Although current affairs go unmentioned in the book, one can sense Ramadan's deep embarrassment at the claims of Mahmoud Ahmadinejad and Osama bin Laden to be emulating the Prophet. Ramadan wants to steal Muhammad back. He uses the Prophet's example to take aim at regimes in the Muslim world that do not allow the practice of other religions or the full participation of women in society.
Ramadan's Muhammad is a model of equanimity, guaranteeing "trust and respect of principles" and inviting his fellow Muslims "to go beyond tolerance to learn, listen, and recognize others' dignity." Even when "relations deteriorated" with the Jews, Ramadan reminds his readers, "the Quran states that any hatred that may incidentally arise from a war cannot obviate the principles to which believers must remain faithful." And in Ramadan's telling, Muhammad's first wife, Khadijah -- the first convert to Islam and a female presence who could almost always be found alongside her husband -- makes a striking case against gender segregation. Muhammad would repeatedly insist before accepting a dinner invitation, "What about her?"
Those predisposed to read between the lines of the book will find some fodder to use against Ramadan, although not much. (One French reviewer objected to Ramadan's use of the term "Muslim advance" to describe Islam's takeover of the Arabian Peninsula, instead of "conquest," allegedly an effort to downplay violence.) For the most part, Ramadan focuses on reclaiming words that have fallen into misuse in the popular lexicon -- words such as "Salafism," which has become code for "potential terrorism" among security officials. Ramadan attempts to restore such terms to their original meaning by explaining the circumscribed contexts in which they were originally invoked. Martyrs are those who refuse to renounce their faith under pressure; jihad is the spiritual and intellectual use of the Koran to defend oneself; taqiyya is the use of dissimulation to end torture or save one's own life. As the journalist Ian Buruma concluded in a recent profile of Ramadan, his message seems to represent "the alternative to violence."

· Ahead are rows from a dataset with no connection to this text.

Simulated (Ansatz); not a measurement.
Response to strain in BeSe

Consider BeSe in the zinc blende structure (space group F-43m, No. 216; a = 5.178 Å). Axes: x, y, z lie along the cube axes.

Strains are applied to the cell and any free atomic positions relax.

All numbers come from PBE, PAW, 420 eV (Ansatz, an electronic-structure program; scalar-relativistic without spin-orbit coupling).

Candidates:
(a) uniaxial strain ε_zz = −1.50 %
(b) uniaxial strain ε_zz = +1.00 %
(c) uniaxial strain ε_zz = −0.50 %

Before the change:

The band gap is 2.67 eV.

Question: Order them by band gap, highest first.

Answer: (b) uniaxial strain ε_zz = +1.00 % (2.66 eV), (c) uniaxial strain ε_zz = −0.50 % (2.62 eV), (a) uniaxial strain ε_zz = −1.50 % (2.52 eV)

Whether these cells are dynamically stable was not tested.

It was, of course, Ramadan's activities other than writing books on theology that brought him to the attention of Western intelligence officials. Yet despite his goal to reform both religion and politics, Ramadan does not ostensibly seek to subvert the line between the two. As a religious leader who encourages Europe's Muslim youth to find religion, he advances the message of monotheism and warns against the light morals and consumerist idolatry of contemporary societies. Ramadan does not agree with Jean-Jacques Rousseau, his fellow citizen of Geneva, who argued that religious faith endangers political loyalty. Instead, he is in line with John Locke in his belief that deep religious conviction is indeed compatible with -- and perhaps even necessary to -- the contract of national citizenship.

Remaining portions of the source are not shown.